Writing Machines is the course website for English 170L at Pomona College in Claremont, California.
Temporality and Possession
Writing about 2Advanced, I find myself intrigued by the idea of temporality and why I find it so threatening. That is, why do I find myself threatened/annoyed by the idea that content can disappear or only be available during certain points in time? (as a brief note, this was brought up in class at one point where we talked about the difference in having information online vs. in a book, and how digital information is at once more ethereal and more permanent than printed works).
Aside from the annoyances with illusionary temporality I already discussed (nothing annoys me more than a pretense to temporality that I can easily bypass), I wonder at my need to have things on my hard drive. That is, even though the video is on YouTube, why do I still feel the need to download it to my hard drive? Hard drives fail, as do other forms of media storage, so in some way the video is safer on YouTube than it is on my hard drive.
Is it because I have to pay in order to access the internet? Whether it’s for power or for internet access, I have to have some sort of money in order to access the information matrix of the net. In this way, I don’t have the rights to internet content the same way I have the right to my own hard drive (though even that right is dubious after various laws passed in the last 5 years…). Is that why I’m afraid of storing all my information online? Of not having a book in front of me? What happens if the the 5C gateway goes down and I’m using a Gutenberg text? Do I get an extension? What if it’s down for weeks? Days? (would time stop? I’ve always been interested in this. Need an extension for a paper? Sever the fiber connection!).
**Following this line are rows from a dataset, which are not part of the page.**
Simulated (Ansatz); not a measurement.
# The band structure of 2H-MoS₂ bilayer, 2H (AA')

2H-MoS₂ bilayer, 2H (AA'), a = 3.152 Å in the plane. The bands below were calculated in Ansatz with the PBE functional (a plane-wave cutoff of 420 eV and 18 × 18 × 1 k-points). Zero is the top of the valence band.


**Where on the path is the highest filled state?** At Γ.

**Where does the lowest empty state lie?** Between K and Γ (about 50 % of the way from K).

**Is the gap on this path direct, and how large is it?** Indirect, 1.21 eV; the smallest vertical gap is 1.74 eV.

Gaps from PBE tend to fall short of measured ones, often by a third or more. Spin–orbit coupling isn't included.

The class discussed aspects of this problem at one point, pointing out the anxiety that no matter what form artists use to present their form, the form will be outdated (and probably inaccessible) at some point in the near future. Did this same anxiety surround the birth of literature? Did Socrates fear that speech, if given over to text, might become outdated and inaccessible? If the great literacy project failed, would his words be lost forever?
Is the digital age just undergoing similar growing pains?